Why voting is important

    It seems like every couple days another natural disaster makes the news somewhere around the world.  Whether it’s a hurricane, wildfire, or flood, it’ll be at the forefront of the news cycle for a couple days and then the public is off focusing on something else.  What we should be focusing on is the fact that the rate of severe weather events has been increasing over the past decades.

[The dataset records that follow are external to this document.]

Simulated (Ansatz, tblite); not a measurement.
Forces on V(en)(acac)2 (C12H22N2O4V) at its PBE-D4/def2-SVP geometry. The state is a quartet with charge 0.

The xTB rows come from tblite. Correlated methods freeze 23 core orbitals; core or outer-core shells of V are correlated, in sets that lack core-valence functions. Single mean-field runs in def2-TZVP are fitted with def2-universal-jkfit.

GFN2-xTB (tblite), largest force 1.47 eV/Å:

    The National Climate Assessment, a study done by multiple U.S. government agencies in 2014, came to the conclusion that the rate of severe weather events is on the rise as a direct effect of human impact on the environment.  It is projected that the cost of these events, both in human life and monetary damage, will only increase if we do not take decisive action to curb our negative impact on the environment. Coastal communities are the most at risk from these more severe events due to the risks presented by hurricanes, storms, and flooding.  Due to the high concentration of U.S. population living near the cost, with coastal counties only taking up 10 percent of land but hosting 39 percent of the U.S. population, this threat is very real for many Americans.

    As of November 2018, the second edition of the National Climate Assessment has further shown that we are on a course for disaster.  The majority of predictions made in the 2014 edition have been shown to accurate by the additional data collected in the four years since the first report.

    The debate about what should be done in response to climate change has been very contentious and tends to skew along party lines, which has limited previous action to proactively mitigate the impact of climate change.  Unfortunately, we have moved beyond our chance for proactive action. A recent report by the United Nations found that if dramatic action is not taken in the next decade to reduce our impact on the environment we will reach a tipping point and inflict irreversible damage on the environment, a timeline that is much more advanced then previous predictions.  

     Now is the time for action.  We no longer have the luxury of indecision.  If swift action is not taken our planet will become increasingly inhospitable to life.  Now is the time to write your representatives and tell them that they need to work to safeguard the future of their constituents through decisive action on climate change. Be vocal in your local chapter of your political party, left or right, and make it clear that they should be supporting candidates that take the threat of climate change seriously.  Now is the time to stand up and say something and not let things go forward as they are. It is no longer an issue of saving the polar bears or protecting the glaciers, we need to act to save ourselves. If we do not act soon we will be remembered as the generations that saw the writing on the wall and turned our backs, at the cost of our children and our children’s children.